Seanad debates

Thursday, 24 November 2011

Address by Dr. Mary Robinson

 

11:00 am

Photo of Ivana BacikIvana Bacik (Independent)

On behalf of the Labour Party group, I am delighted, Dr. Robinson, to welcome you very warmly back to the Seanad after some years. After hearing Senator O'Brien describe his intermediate certificate year in 1990, we all feel like elders in this House.

I am so glad you are here today. Your career has been a credit to Ireland. You have represented us so well on the international stage and you have been a powerful advocate for human rights - not just at home, but abroad as well - throughout your very distinguished career.

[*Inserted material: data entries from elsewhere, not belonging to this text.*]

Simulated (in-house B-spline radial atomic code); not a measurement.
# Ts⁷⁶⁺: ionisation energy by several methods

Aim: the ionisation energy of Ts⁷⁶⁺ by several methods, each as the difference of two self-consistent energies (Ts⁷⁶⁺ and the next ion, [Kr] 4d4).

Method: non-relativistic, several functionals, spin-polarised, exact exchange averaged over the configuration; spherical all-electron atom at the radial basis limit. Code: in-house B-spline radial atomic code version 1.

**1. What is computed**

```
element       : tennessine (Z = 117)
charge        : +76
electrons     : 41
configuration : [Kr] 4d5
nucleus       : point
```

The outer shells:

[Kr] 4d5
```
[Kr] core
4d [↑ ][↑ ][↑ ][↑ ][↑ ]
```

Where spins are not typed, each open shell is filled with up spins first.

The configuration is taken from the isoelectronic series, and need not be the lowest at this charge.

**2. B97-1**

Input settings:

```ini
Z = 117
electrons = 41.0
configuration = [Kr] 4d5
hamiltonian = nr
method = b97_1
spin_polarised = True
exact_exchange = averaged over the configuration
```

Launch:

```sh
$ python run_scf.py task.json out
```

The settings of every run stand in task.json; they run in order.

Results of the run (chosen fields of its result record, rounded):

Like Senator O'Brien, I feel the Leader has said all I wanted to say in paying tribute to your long and distinguished career, both here in Ireland and overseas. However, I should say a personal word of thanks to you, because I am the only person here to whom you were not only a lecturer in Trinity College, but also a client of yours as a barrister in a relatively profile case in the late 1980s involving the provision of information on abortion when I was a student leader. Just as Senator O'Brien's parents have a view on your career, my mother is eternally grateful to you for keeping me out of jail, as she saw it at the time. She and my grandmother were very enthusiastic footsoldiers for you during the presidential election campaign in 1990 as a direct result of the work you did in representing us in court.

That work was one of the many ways in which you were prepared to take on issues that were not always popular and issues that often brought a great deal of hostility down upon you at the time, but issues on which you were subsequently vindicated. Such issues include contraceptive rights and freedom of expression on information on abortion. Those are issues which we should continue to work on in the Seanad.

I would like to comment briefly on the transformative role you played in the presidency and in the Seanad, before returning to the issue of what we can do in the Seanad to further your work. You truly transformed the presidency on taking office in 1990 and made it a revitalised office. It is fair to say that tradition was continued by your successor, Mary McAleese, and I am sure it will be continued by President Michael D. Higgins. With characteristic modesty, you have not spoken about many of the other aspects of work which you have done since leaving the presidency not only as UN High Commissioner for Human Rights, but also as honorary president of Oxfam International, as well as work with the Realizing Rights initiative and the Mary Robinson Foundation for Climate Justice. I should also mention, as a Trinity College Senator, your work as Chancellor of the University of Dublin, for which we are very grateful.

During your career in the Seanad, you also took on quite a range of different issues, and you only touched on a few of those. Your work made a significant contribution in bringing about subsequent change. Examples include the rights of women to sit on juries, the requirement that all women resign from the Civil Service on marriage, gay rights and changes in the law on homosexuality, work on penal reform and work on heritage and on preserving Wood Quay.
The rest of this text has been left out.